Case Name: Top Gun Drywall Supply, Inc. v. Layton Construction Co., Inc., et al.
Case No.: 1-14-CV-265278
Defendant/cross-complainant/cross-defendant Layton Construction Co., Inc. (“Layton”) demurs to the cross-complaint (“Cross-Complaint”) filed defendant/cross-complainant/cross-defendant Champion Construction, Inc. dba Champion Construction Services (“Champion”).
This is an action for breach of contract, indemnity and fraud arising out of a payment dispute in a construction protect. In March of 2012, Champion bid on a project making various improvements on the property located at 19800 Vallco Parkway in Cupertino (the “Project”) and was selected by general contractor Layton to perform the drywall and metal framing. (Cross-Complaint, ¶ 9.)
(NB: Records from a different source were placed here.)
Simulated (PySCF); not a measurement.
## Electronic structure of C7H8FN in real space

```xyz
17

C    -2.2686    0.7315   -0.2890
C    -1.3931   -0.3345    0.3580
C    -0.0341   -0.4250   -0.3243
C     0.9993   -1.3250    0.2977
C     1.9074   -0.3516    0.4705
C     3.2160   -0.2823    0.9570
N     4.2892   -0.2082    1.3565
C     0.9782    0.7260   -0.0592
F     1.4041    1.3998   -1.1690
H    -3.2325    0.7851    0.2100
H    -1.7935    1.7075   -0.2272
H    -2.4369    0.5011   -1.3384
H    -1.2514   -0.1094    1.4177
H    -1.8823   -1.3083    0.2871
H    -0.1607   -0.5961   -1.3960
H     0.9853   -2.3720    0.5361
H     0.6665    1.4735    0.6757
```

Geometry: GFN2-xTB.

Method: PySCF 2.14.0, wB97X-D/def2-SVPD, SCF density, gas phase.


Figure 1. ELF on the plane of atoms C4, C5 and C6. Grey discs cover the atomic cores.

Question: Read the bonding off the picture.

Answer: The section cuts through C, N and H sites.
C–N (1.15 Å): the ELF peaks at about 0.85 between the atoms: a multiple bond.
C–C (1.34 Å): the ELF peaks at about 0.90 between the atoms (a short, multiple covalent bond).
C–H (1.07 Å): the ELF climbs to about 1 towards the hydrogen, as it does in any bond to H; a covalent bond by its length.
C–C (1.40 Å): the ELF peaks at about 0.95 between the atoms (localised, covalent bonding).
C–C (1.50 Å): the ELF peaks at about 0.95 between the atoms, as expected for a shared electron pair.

In August 2012, Layton required that another drywall contractor be brought in to split the work on the project and selected defendant Mission Drywall Systems (“Mission”) to fulfill that role. (Cross-Complaint, ¶¶ 10, 11.) In October 2012, Layton executed separate drywall/metal framing subcontracts with Mission and Champion which allocated work on the drywall/metal framing and required the subcontractors to supply all materials and labor. (Id., ¶ 12.) The subcontracts also provided that if either Mission or Champion did not perform, Layton was responsible for completion of the Project. (Id., ¶ 13 and Exhibits A and B.)
Following the execution of the contract and at Layton’s request, Champion ordered the materials up front for the entire project through plaintiff Top Gun Drywall Supply, Inc. (“Top Gun”) and began billing the materials as they were delivered for the initial phase of drywall installation. (Cross-Complaint, ¶¶ 14, 15.) Layton demanded that Top Gun’s invoices be split between Mission and Champion, regardless of the phase for which the materials were provided, and withheld payment until this was done. (Id., ¶ 16.) Champion acquiesced to the demand. (Id.)
On July 22, 2013, having concluded its work, Champion advised Top Gun that all remaining materials were to be billed to Mission. (Cross-Complaint, ¶ 19.) Layton paid Champion and Top Gun via joint checks for the full amount of materials billed under Champion’s subcontract; in turn, Top Gun received payment in full for all materials billed under Champion’s subcontract and as a result, issued an unconditional final waiver and release to Champion on October 10, 2013. (Id., ¶ 20.)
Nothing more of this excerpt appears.